Modern Data Engineering Project with Uber Dataset
Introduction
- Objective: Create a data model and transformation code for the Uber dataset. Then deploy it on Google Cloud using Mage and load the data into BigQuery to create a dashboard.
- Components: Google Cloud Storage, Compute Engine, Mage (modern data pipeline tool), BigQuery, and Looker Studio for visualization.
Prerequisites
- A laptop with a stable internet connection.
- Basic understanding of Python, SQL, and Jupyter Notebook installed.
- Courses available on Python and SQL are suggested for foundational knowledge.
Google Cloud Products Used
- Google Cloud Storage: Stores all types of files and acts as object storage.
- Google Compute Engine: Analogous to EC2 in AWS; deploys Mage instance and transformation code.
- BigQuery: Cloud-based data warehouse for storing and analyzing data using SQL.

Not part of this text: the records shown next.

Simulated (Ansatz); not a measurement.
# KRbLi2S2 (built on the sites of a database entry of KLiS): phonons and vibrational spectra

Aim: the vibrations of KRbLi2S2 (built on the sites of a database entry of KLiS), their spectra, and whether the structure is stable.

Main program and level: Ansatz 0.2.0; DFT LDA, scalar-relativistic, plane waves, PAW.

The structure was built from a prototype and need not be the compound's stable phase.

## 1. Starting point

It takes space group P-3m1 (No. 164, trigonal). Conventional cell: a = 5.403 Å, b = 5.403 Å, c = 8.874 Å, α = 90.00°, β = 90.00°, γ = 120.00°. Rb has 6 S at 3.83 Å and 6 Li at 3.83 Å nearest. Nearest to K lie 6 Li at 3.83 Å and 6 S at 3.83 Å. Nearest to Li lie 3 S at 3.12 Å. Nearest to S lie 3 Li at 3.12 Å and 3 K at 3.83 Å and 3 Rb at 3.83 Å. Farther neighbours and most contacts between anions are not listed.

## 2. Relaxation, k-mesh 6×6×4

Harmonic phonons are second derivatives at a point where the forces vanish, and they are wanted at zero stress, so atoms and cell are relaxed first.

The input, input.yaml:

- Looker Studio: BI tool for creating dashboards.
Mage: Data Pipeline Tool
- Description: Similar to Airflow but with more functionality and easier interaction. Provides code templates for loading, transforming, and loading data to target locations.
- Website: Explore Mage on their official website.
Fact and Dimension Tables
- Fact Table: Contains quantitative measures like total numbers, revenue, etc.
- Dimension Table: Contains descriptive attributes like product descriptions.
- Example: Order table (fact) and customer, product, date (dimension).
Uber Dataset Details
- Includes yellow and green taxi trip records with fields like pickup/dropoff times, locations, distances, fare, etc.
- Data Dictionary: Provides descriptions of each column in the dataset.
Data Modelling Using Lucidchart
- Fact Table: Vendor ID, DateTime ID, Passenger Count, Trip Distance, Rate Code, etc.
- Dimension Tables: Created for date/time, passenger count, trip distance, pickup/dropoff locations, rate code, and payment type.
- Steps: Use Lucidchart for ERD. Each dimension table has a primary key for unique identification.
Data Transformation in Jupyter Notebook
- Read the Dataset: Import Pandas and read the CSV file.
- Convert Date Columns: Convert pickup and dropoff times to datetime format using
pd.to_datetime()
.
- Create Dimension DataFrames: Drop duplicates, reset indices, extract relevant columns, and assign primary keys.
- Create Fact Table: Merge all dimension tables with the original data and select necessary columns.
- Store Dataframes: Convert into dictionary and pass to Mage.
Setting Up Google Cloud Environment
- Create Google Cloud Account: Free $300 credit at signup.
- Google Cloud Storage: Create a bucket and upload the dataset. Make the dataset public to get a URL for accessing it from Mage.
- Google Compute Engine: Create an instance, install Python, PIP, and necessary libraries.
- Install and Start Mage: Use PIP to install Mage. Run Mage and access its UI.
- Firewall Rules: Ensure proper rules are set to allow traffic on necessary ports.
Creating and Running Data Pipeline in Mage
- Data Loader Block: Use API to fetch data from Google Cloud Storage using the public URL of the dataset.
- Transformation Block: Write transformation logic to process the data as per the dimension model and convert it to dictionary format.
- Data Exporter Block: Export transformed data to BigQuery. Pass each DataFrame from the transformation block into corresponding BigQuery tables.
Analyzing Data in BigQuery
- Create Dataset and Tables in BigQuery: Verify tables and preview data.
- Run SQL Queries: Join tables using common fields and run analysis queries to gain insights.
- Assignment: Practice queries for insights such as top pickup locations, total number of trips by passenger count, and average fare by hour.
Creating Dashboard in Looker Studio
- Set Up Looker Studio: Connect to BigQuery dataset and import tables.
- Design Dashboard: Add filters, scorecards (metrics), maps (pickup locations), and charts (for visualization).
- Customize: Adjust appearance, styles, and add necessary visual elements.
Conclusion
- End-to-End Project: Covers from data extraction, transformation, loading to BigQuery, and visualizing in Looker Studio.
- Future Work: Experiment with different datasets, model, and create new dashboards. Share progress on social media.
(C) Congratulations if you reached the end of this project tutorial!